Worried about a hostile takeover, that once-rare acquisition strategy that's in vogue now that Wells Fargo & Co. is trying to takeover First Interstate Bancorp?
Banking lawyers said institutions can take several steps to ward off these uninvited advances.
"Nothing is an absolute killer," said Mike Greenspan, a partner at Thompson & Mitchell. "But you can make it very difficult for people trying to take you over."
The first barrier: strong economic performance.
"The most important thing is to have a performance record and a market recognition of that record so no one can afford to buy you," said one lawyer active in merger work. "That is absolutely the first line of defense."
Bankers also should recruit a board of directors firmly committed to independence. "You can have all the corporate defenses you want in the world, but if the board decides not to continue with independence, those defenses are irrelevant," the lawyer said.
Bankers with committed boards and strong earnings should look to corporate defenses as a third layer of defense.
Mr. Greenspan said golden parachutes are the most common. These devices force the bank to shell out up to 2.99 times a senior executive's salary if the acquirer fires him. This makes it very expensive for the acquirer to install its own people, usually a given in any deal.
Banks also can adopt staggered terms for their boards of directors. This makes it harder for a hostile bidder to install a board that wants to sell, Mr. Greenspan said.
Banks also can use blank-check preferred stock, a type of security that allows the board to define its terms. This allows the board to issue types of stock most likely to derail the merger.
One common tactic is to issue a type of stock that prevents the acquirer from merging its books with the target bank's. Instead, it must reevaluate all of the assets on the books, a process that could significantly reduce the new bank's capital.

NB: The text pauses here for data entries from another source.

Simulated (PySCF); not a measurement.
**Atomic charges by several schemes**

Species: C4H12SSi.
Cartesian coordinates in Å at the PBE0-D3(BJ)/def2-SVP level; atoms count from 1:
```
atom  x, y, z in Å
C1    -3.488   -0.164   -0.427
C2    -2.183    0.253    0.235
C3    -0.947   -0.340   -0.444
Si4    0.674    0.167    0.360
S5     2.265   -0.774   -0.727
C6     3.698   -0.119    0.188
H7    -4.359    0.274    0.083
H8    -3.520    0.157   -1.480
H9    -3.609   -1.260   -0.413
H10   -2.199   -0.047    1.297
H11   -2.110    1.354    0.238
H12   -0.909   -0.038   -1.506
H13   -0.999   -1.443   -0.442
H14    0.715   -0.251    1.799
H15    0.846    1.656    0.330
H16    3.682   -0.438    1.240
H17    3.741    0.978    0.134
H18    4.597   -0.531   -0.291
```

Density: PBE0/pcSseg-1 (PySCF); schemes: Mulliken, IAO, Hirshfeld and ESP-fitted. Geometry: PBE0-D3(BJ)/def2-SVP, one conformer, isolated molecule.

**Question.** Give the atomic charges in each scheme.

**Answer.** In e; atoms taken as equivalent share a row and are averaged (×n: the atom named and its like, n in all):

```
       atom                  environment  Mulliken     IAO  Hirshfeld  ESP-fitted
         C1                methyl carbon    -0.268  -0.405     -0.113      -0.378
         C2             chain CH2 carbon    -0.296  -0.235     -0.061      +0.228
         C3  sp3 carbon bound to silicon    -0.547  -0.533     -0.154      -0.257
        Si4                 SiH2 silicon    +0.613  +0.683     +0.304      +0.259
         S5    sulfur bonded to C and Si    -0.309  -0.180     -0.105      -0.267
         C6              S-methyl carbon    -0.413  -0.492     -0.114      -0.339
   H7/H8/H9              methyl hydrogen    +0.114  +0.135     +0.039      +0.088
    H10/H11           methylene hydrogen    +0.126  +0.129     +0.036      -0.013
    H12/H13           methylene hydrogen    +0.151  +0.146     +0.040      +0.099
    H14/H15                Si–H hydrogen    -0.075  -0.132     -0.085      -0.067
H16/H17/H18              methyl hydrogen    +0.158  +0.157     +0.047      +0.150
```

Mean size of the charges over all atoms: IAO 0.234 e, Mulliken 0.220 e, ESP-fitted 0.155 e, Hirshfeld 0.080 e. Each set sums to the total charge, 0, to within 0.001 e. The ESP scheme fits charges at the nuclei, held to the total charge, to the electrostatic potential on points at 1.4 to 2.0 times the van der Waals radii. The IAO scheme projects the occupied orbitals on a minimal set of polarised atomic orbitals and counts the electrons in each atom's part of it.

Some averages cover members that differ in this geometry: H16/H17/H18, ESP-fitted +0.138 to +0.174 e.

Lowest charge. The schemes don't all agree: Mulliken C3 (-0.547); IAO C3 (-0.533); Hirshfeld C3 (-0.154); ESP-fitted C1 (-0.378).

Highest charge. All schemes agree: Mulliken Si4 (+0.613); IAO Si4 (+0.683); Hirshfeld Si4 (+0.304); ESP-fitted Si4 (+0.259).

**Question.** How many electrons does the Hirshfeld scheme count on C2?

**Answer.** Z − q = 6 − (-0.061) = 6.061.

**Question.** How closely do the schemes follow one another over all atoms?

The stock does have a drawback. The shareholders must delegate their authority to the board, something they may be unwilling to do.
But the defenses don't end there. Poison pills are fashionable in other industries, Mr. Greenspan said. These deals permit shareholders to buy company stock at half-price during hostile takeovers. That balloons the amount of stock in circulation, significantly increasing the total the acquirer must dish out.
Bankers also can include special clauses in property leases to drive up the price of a deal. These clauses provide for significant lump-sum payments if the bank must close the facility.
Finally, a bank can employ the "crown jewel defense," in which it agrees in advance to sell a key asset at below market rates if the institution is taken over.
"They aren't going to take you over if it is that crown jewel that they want," Mr. Greenspan said.
These defenses are not insurmountable. Acquirers can sue the bank's management if the takeover protections are not in the shareholders' best interests.
Bank management must be able to point to a detailed business plan that outlines how independence benefits stockholders, Mr. Greenspan said.
Bankers and their boards also shouldn't reject a deal outright. "Take the time and analyze the offer and consult with the business plan," he said. "Only then make a reasoned decision to reject the offer."
First Interstate appears destined to lose its independence - either it will succumb to Wells Fargo or it will sell to a friendly suitor.
Legal experts said the battle has ignited fears among some bankers that they could be next. "They have reacted by saying everyone is at risk," Mr. Greenspan said. "They are saying if they will make a takeover for a $90 billion bank, they'll easily go after a $35 billion bank."
But it's unclear whether the Wells bid will open the banking industry up to more hostile mergers. The industry's other celebrated hostile takeover - Bank of New York's acquisition of Irving Trust in 1988 - was followed by nothing but friendly mergers.